Short-Term Debt Versus Long-Term Debt
In general, you don't want to invest in a company that has a large amount of short-term debt when compared to the company's long-term debt. If the company in question has an exorbitant amount of debt due in the coming year, then there may be questions as to whether the company is prepared to handle it.
However, this is not a concern for either AT&T or Verizon, as AT&T carries just $3.5B in short-term debt, while Verizon carries about $4.4B. Unfortunately, these numbers are dwarfed by their long-term debts.
Long-term debt is debt that is due more than a year from now. However, an excessive amount of it can be crippling in some cases. For this reason, the less of it, the better. Companies that have sustainable competitive advantages in their fields usually don't need much debt in order to finance their operations. Their earnings are usually enough to take care of that. A company should generally be able to pay off its long-term debt with 3-4 years worth of earnings.
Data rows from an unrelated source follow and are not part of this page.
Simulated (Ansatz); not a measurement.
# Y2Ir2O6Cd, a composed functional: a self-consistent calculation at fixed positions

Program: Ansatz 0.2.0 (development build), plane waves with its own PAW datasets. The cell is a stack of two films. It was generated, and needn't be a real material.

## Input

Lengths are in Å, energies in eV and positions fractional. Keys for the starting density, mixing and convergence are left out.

Unfortunately, this is not the case with either AT&T or Verizon. AT&T currently carries over $66B in long-term debt, while Verizon has almost $48B. This, of course, is due mostly to their network and infrastructure investments that are needed to stay at the top of their industry.
In determining how many years worth of earnings it will take to pay off the long-term debt, I use the average of non-GAAP earnings over the last 3 years. AT&T's average non-GAAP earnings is $13.4B. Unfortunately, I could only get the last 2 years of non-GAAP earnings for Verizon. This average is about $6.4B. When you divide the long-term debt by the average earnings of each company, here is what we find.
Years of Earnings to Pay off LT Debt = LT Debt / Average Earnings
For AT&T, here is how it looks: $66.4B / $13.5B = 4.92 years
For Verizon, it looks like this: $47.6B / $6.37B = 7.47 years
This isn't good for either company, but I'd have to give the edge to AT&T. The long-term debt is one of my biggest concerns for both companies.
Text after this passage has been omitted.